Sunnyside receives $2.3 million construction grant

This past Monday, Sept. 10, the Sunnyside City Council amended its 2007-2012 six-year transportation improvement program to allow for a $2.3 million grant it received from the Yakima Valley Conference of Governments.

The money will go towards construction on the South First Street expansion project.

Sunnyside Public Works Director Jim Bridges said the project will include rebuilding South First Street north of I-82 to Lincoln Avenue. The project will extend approximately 600 feet east of the Lincoln Avenue and South First intersection. The surface on South Hill Road from Guernsey Street to South First Street will also be rebuilt, including approximately 300 feet of road east of the South First Street and South Hill Road intersection.

Bridges said plans include curbs, gutters, sidewalks, storm drains, utility adjustments, a traffic light at the intersection of Lincoln Avenue and South First Street and a roundabout for the intersection of South First Street and South Hill Road.

So far the city has received $1.4 million from the Federal Highway Administration, $1 million from the Washington State Transportation Improvement Board and now the $2.3 million from the Yakima Valley Conference of Governments, a grant the city had to apply for.

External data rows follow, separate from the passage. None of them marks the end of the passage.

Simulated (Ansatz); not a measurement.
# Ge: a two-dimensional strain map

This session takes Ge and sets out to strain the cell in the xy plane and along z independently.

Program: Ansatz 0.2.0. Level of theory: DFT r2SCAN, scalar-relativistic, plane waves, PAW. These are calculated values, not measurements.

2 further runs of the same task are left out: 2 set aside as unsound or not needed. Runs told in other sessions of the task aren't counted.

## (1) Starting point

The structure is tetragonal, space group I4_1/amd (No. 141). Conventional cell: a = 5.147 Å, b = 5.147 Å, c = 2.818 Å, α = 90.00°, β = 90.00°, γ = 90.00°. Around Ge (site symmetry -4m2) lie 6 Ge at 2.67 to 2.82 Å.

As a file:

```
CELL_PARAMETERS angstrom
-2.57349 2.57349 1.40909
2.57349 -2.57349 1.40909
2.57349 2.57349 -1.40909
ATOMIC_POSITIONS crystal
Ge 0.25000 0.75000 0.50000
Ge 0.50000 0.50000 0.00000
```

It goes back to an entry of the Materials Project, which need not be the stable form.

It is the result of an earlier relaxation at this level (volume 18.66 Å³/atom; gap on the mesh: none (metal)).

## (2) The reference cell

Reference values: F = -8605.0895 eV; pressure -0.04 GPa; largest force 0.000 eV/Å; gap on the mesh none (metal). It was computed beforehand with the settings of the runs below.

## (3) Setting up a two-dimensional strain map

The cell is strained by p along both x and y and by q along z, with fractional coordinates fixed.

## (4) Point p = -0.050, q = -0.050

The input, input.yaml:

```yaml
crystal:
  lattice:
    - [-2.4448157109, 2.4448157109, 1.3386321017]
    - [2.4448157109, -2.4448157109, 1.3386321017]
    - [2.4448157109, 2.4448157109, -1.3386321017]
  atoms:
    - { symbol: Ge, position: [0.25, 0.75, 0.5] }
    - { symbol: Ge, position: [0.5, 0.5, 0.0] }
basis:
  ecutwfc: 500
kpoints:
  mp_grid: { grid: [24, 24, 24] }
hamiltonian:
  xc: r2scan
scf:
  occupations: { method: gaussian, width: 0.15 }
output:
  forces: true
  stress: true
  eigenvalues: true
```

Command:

"We're very happy," Bridges said of receiving the grant.

He explained the money is surface transportation program dollars and every city in Washington used to get a specific amount of dollars for projects. Problem was, he said, some cities weren't spending the money.

Governor Gregoire decided she wanted the money to go to active projects, so she created a competitive grant application process for the funds. Sunnyside applied and was successful.

So far the city has spent $1.2 million on engineering designs, environmental studies, right-of-way acquisition and laying pipe in the drain that runs along South First Street.

There isn't a timeline for the money to be spent and Bridges said construction cannot begin until all property necessary for right-of-way has been acquired by the city and certified by WSDOT and the Federal Highway Administration.

The city will receive $591,564 this year and the remainder of the $2.3 million in 2008.